We should plot the residuals to assess whether the data meet the assumptions of the test.

opar <- par(mfrow = c(2, 2)) # Create a 2x2 plotting grid
plot(SSRI.lm, which = 5)     # Plot residuals for each factor level
plot(SSRI.lm, which = 1)     # Plot residuals vs. fitted values
plot(SSRI.lm, which = 2)     # Plot a Q-Q plot
plot(residuals(SSRI.lm) ~ I(1:60), main="Residuals vs Exp. Unit", font.main=1, data=d)
par(opar)                    # Return to original plotting settings (i.e., a 1x1 grid)

They look good.

The omega_squared() function does not work correctly on random- or mixed-effects models fitted with aov() or lm(). If we want an effect size for Type, we need to calculate it manually or refit the model using lmer().

There is a significant difference among the SSRIs within Type ($F_{2,56}=4.658, p=0.013$), but no significant difference between Types ($F_{1,2}=1.138, p=0.398$).

To plot the results of an ANOVA with a nested random effect, you may wish to plot a single data point representing the mean of each subgroup, with a 95% CI calculated from the pooled standard deviation at the subgroup level.
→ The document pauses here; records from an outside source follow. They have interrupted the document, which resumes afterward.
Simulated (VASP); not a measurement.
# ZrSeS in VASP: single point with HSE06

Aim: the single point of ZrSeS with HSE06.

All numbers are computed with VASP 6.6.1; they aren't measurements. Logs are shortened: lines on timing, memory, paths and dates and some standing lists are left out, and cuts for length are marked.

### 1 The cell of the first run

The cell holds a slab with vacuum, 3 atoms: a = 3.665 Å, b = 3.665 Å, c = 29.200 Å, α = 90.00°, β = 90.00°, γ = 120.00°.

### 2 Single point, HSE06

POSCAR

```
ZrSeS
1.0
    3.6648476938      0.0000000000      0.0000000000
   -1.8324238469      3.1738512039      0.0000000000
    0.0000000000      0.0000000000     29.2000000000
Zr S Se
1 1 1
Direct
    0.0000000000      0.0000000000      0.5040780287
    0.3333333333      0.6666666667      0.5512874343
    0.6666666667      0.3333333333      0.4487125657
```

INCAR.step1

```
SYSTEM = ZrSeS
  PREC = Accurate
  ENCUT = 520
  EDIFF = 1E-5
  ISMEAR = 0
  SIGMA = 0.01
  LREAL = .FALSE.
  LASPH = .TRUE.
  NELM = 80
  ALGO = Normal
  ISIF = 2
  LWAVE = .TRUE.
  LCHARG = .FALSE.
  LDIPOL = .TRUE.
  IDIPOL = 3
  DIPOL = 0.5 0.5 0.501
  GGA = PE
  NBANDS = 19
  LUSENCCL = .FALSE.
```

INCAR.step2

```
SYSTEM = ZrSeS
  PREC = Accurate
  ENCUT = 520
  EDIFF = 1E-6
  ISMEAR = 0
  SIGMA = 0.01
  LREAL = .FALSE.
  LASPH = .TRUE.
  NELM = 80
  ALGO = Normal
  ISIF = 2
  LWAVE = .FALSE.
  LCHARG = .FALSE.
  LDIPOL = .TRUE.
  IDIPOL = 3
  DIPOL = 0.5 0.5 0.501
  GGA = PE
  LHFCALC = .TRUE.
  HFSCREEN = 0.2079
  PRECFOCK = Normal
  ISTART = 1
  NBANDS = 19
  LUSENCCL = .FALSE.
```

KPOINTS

ag <- aggregate(Ki ~ SSRI %in% Type, data = d, mean)  # Mean for each SSRI
ag2 <- aggregate(Ki ~ Type, data = d, mean)           # Mean for each Type
SD.subgrp <- sqrt((7219.9-1549.9)/15) # (subgrp MS - error MS) / num. reps per subgrp
ag2$CI <- qt(1 - 0.05/2, df = 2) * SD.subgrp/sqrt(2)

ggplot(data = ag, aes(x = Type, y = Ki)) +
  geom_jitter(height = 0, width = 0.1, alpha = 0.3) +
  geom_pointrange(data = ag2, aes(y = Ki, ymin = Ki-CI, ymax = Ki+CI)) +        
  labs(x = "Drug Type", y = expression(italic(K[i])*" (nM)")) +
  theme_few()

Our 95% CIs for the effect of brand-name vs. generic drugs are massive! That is because we did too much sampling at the wrong level of the experiment: replicates of each SSRI… Instead, we should have invested those resources by sampling more than two brand-name and generic SSRIs.

Analysis in `aov()`

To conduct this ANOVA in aov(), we need to specify an Error() term. For complex models, these can become quite complicated. In this case, Type + Error(Type:SSRI) indicates that SSRI is a random effect nested in the fixed effect Type.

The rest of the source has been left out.